“A writer who draws” is how Saul Steinberg described himself. Twenty years after his death, the graphic artist remains best known as the swiftfooted and bonkers satirist behind over eighty covers for The New Yorker. In the beloved artist catalogs he assembled for Viking and Knopf throughout his career, he played with the slippery ability of words to replace (and to reduce) complex experiences. What does the feeling of duration look like? In answer, in his book The Inspector (1973), he stacked cartoon words in a tower, big to small: Year, Month, Day, Hour, Minute, Second, with a flag, Now, flapping at the top. And the feeling of ambition? For Steinberg, it looked like a businessman speeding down a mountain on a Yes-shaped wagon—headed straight for the But-shaped wall below.
The title of his rich new retrospective at Pace Gallery in Manhattan, “In the Library,” brings into sharp relief the problems of representation he dealt with in his cartoon allegories. Focusing on sculpture, a medium that absorbed his later years, the show is small but tartly chosen. Its installation in Pace’s working library, opposite a wall of reference books, cunningly puts the punchline before the setup.

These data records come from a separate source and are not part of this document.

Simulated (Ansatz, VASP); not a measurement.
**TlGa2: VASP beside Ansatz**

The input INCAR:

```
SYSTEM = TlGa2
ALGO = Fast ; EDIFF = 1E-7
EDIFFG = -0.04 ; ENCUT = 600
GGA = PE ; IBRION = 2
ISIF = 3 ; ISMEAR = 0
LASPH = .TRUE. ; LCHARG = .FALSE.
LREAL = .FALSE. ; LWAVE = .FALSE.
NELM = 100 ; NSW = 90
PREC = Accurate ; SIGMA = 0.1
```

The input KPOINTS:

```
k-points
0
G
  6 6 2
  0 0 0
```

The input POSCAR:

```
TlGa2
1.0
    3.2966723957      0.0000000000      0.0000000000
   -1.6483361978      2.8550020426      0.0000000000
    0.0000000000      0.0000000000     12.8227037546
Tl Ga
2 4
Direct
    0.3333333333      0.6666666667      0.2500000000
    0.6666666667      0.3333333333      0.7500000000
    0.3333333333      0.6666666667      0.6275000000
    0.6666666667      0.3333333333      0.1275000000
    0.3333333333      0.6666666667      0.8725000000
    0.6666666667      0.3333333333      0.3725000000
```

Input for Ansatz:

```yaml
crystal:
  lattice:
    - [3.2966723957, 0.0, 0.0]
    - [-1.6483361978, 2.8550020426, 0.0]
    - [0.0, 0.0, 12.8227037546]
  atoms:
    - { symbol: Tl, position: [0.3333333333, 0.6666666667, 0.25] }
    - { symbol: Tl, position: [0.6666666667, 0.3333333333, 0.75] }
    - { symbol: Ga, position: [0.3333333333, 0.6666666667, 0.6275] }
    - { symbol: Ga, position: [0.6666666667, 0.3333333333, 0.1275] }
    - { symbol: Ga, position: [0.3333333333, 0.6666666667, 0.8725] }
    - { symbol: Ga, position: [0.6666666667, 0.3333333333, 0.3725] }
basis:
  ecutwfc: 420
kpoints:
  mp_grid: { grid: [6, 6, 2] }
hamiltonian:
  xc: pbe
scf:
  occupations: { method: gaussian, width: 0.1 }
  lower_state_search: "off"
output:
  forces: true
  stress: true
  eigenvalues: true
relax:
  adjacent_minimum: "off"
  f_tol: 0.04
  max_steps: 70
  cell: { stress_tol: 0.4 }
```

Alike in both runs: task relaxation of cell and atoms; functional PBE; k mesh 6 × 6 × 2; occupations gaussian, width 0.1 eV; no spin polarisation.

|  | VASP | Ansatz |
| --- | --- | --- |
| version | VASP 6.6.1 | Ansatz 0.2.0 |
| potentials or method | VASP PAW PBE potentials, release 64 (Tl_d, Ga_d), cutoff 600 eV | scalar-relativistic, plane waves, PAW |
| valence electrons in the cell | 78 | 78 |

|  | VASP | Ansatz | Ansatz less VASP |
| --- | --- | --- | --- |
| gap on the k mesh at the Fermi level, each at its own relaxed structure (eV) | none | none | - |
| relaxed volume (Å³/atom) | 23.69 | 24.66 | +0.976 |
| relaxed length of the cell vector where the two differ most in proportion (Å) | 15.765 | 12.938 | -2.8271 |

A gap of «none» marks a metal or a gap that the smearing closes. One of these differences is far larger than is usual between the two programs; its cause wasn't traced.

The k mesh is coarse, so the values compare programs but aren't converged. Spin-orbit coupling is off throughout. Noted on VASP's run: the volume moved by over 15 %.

Among the many pieces on display are books themselves, or approximations of them. Steinberg whittled paperbacks from blocks of wood, running a crude pencil around the outer edge to suggest a gathering of pages and leaving just enough pucker in the middle to imply a binding that has been cracked open and laid flat. The pages in these books contain gibberish text or imitations of the faded engravings in an antique volume. (Steinberg had an extraordinary ability to replicate handwriting without a single legible character. Try it—it’s harder than you think.) His “notebooks” from 1989 pair Polaroids on the left pages (shots of himself and of a street scene) with slapdash pencil copies of these photos on the right.
While the Pace librarians squeak their ladder cart across the room to retrieve a title from the top shelf, Steinberg’s tomes make a parody of their good labor—a gentle mockery of reading. Scrutinizing these wooden books, you are admitted to a joke in some foreign language about how meaning gets inferred from print. The confusion they inspire, that an implied correspondence between something lived and something described does not quite fit, suffuses the rest of the show down to its tiniest details.
This dissonance has always been an effect of Steinberg’s mystifying “post card” landscapes, of which several are on display. In Sixteen Landscapes (1972-1979), a grid of carefully rendered oils, the clouds appear photographic from a distance, but beneath these skies, clumsy skyscrapers and vehicles intrude in graphite. They look like an ideal of the word “city” dreamed up by someone who has never been to one. While the faux books pull you, the viewer, into some simulation of your own life, these works on paper, with their clash between the observed and the conceived, allow you to eavesdrop on someone else’s frustrations with reality.
Displayed singly or in assemblage are a bedroom’s worth of household items. Sculpture invigorated Steinberg during a creative block with paper: “This new passion for wood—what fragrance!” he said in 1973 of his Table Series, “In working on them there’s only pleasure, the mind is at rest, it’s the happiness of a horse.” Fashioned mainly of wood and paint, each object in the show wears an endearing sense of purpose: manhandled pencil nubs, battered nibs, brushes caked in paint, slivers of lemon and cucumber articulated with seeds and skin, a matchbook unfurled and ready to be peeled for a strike, a motel key and its fob for the tenth floor, room two.
Summer Table (1981), the most immersive piece in the room, is a full-scale drafting table arranged exactingly with make-believe studio wares. On the table, Steinberg has inscribed halos in pencil around his piles of stuff, his paint cases, brushes, picture books, a painting-in-progress, an old tomato can full of his tools—instructions left visible for their placement in the installation’s reassembly. When you spend time in another person’s space, he reminds us, its accumulations appear so intentional as to possess their own alien confidence.
The table is worth the trip on its own, not just for the visual smorgasbord but for the fresh way of seeing it offers. A wooden briefcase (composed of segments of board joined by a hinge) lies open, and from its lid hang geometric stalactites of different sizes and lengths, facing corresponding cubby holes in the base. If only you could shut the lid and unite them. Similarly, across the table, an artist’s palette is inset with footprints that await chunky prisms of wooden “paint.”
By making such nursery toys out of the tools an artist might use to describe his world, Steinberg takes a swipe at the whole absurd enterprise of professional adulthood. Into a single corridor of objects, curator Arne Glimcher has distilled one of the artist’s favorite tricks: Steinberg reduces you to that inviting but unsettling preverbal suspicion that the visual realm might not yet have a name but nonetheless obeys some system beyond your reach.